Carbondale resident Erin Quinn scouts books on Thursday at the Glenwood Springs Branch Library.
Taylor Cramer/Post Independent

Garfield County Commissioners on Tuesday stated they will take applications and interview candidates for three positions on the Garfield County Libraries Board of Trustees, despite the reappointment of two trustees by the libraries board during a public meeting on Thursday, Nov. 7.

“It comes back to the fact that the library board doesn’t have the ultimate or the final say on their board members,” Commissioner Tom Jankovsky said during the meeting Tuesday. “That has been in the purview of the board of county commissioners since the library board was established.”

According to the board of county commissioners, there are three openings on the libraries board to fill: one due to the resignation of member Crystal Mariscal and two from terms ending for current board members. 



The libraries board believe current members seeking reappointment can be approved by the libraries board and do not need to go to the county commission for final consideration, which is why the board moved to reappoint two members last week.

The Garfield County Public Library District is governed by a board of seven trustees, one from each of the six municipalities, Parachute, Rifle, Silt, New Castle, Glenwood Springs and Carbondale, and one member at large.




During a public meeting on Thursday, Nov. 7, the Garfield County Libraries Board of Trustees reappointed two current representatives, Jocelyn Durrance, Carbondale, and Susan Use, Glenwood Springs, whose terms were set to expire on Dec. 31. 

The board of county commissioners started advertising for three spots on the board of trustees on Nov. 5: one for Carbondale, one for Glenwood Springs and one for New Castle, to replace representative Crystal Mariscal who resigned from the board effective Nov. 8.

“It’s our opinion that that is not effective,” Garfield County Attorney Heather Beattie said Tuesday when asked if the libraries board’s reappointment of Durrance and Use on Nov. 7 was official.

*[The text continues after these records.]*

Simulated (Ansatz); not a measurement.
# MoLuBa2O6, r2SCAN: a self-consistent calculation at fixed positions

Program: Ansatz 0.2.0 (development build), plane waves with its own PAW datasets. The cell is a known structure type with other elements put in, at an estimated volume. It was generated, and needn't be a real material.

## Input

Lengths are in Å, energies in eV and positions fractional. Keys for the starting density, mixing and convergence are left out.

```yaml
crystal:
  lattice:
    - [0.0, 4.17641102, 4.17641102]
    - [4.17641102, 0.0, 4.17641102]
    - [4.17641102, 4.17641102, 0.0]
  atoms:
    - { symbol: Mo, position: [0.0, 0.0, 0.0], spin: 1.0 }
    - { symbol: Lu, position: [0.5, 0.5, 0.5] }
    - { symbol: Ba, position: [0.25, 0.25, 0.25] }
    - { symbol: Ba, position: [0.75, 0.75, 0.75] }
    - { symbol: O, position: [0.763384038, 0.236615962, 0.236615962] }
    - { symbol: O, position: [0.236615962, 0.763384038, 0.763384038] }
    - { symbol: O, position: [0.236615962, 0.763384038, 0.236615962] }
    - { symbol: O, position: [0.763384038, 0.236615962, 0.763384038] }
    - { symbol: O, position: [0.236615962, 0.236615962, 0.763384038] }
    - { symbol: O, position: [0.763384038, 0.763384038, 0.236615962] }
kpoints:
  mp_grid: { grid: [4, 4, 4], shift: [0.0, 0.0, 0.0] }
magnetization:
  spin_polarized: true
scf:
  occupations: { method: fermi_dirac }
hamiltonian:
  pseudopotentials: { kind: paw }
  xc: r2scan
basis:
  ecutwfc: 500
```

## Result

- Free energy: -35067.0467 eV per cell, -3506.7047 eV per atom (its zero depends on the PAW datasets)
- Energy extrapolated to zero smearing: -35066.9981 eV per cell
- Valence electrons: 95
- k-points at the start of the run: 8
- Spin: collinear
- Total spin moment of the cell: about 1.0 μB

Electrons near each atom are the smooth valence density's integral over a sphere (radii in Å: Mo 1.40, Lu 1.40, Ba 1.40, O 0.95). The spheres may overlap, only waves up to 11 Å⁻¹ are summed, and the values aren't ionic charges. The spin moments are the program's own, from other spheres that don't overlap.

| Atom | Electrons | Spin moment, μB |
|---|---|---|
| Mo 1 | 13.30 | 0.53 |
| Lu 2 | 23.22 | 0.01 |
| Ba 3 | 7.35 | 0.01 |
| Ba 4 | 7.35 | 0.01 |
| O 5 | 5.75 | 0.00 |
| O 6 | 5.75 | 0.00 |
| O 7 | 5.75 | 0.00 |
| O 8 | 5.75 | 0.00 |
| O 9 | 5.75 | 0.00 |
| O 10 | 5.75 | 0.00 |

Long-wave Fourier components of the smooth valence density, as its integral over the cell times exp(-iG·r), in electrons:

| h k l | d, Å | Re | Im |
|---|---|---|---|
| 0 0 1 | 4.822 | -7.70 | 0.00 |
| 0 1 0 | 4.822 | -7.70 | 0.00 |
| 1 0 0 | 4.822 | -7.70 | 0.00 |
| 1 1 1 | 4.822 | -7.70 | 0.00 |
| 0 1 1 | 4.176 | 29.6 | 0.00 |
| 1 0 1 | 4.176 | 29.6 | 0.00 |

During the libraries board meeting on Nov. 7, Board President Adrian Rippy-Sheehy referred to the Garfield County Public Library District Board Bylaws, which states that “any new member of the board shall be presented to the Garfield County Commissioners to affirm an appointment.”

Earlier this year, commissioners approved resolution 24-12, which states that “Whenever a vacancy on the board of trustees occurs, due to the expiration of a term of office or otherwise, the board of county commissioners, acting as a committee, shall appoint a qualified person to fill the vacancy. Said appointment must be ratified by two-thirds majority vote of the commissioners.”

“I just wanted to say, this is something that we may not agree on this particular point. It seems to me that they’re not in agreement with this,” ” Beattie said. “That’s really why the board, in March of this year, the 24-12, that specific resolution, specifically states and gives the board of county commissioners the authority to appoint any new members, any members whose terms are expiring. So I think that’s actually being misunderstood by the library district.”

The  Garfield County Libraries Board of Trustees and Board of County Commissioners will meet on Nov. 21 to finalize an intergovernmental agreement outlining the trustee appointment process. 

“We have always been able to just say the board has selected these people for reappointment, and the board of county commissioners rubber stamped it,” Jamie LaRue, executive director of Garfield County Libraries, told the Post Independent Tuesday. “The two versions that we’ve seen of the IGA, one that we proposed, one that they proposed, they continued that, so the assumption was that we would again be able to just automatically sign up people who had already been appointed by the board of county commissioners.”

Beattie stated during the county commission meeting on Nov. 4 that even if signed on Nov. 21, the IGA will not take effect until 2025 and will not impact the trustee appointment process in December. 

Commissioners plan to interview candidates for all three libraries board spots on Dec. 5 and appoint trustees on Dec. 9.

“This board is going to appoint new members, and who knows, they may end up being the same members that have applied and that the library board has appointed,” Beattie said. “We’ll just have to see how it plays out in December.”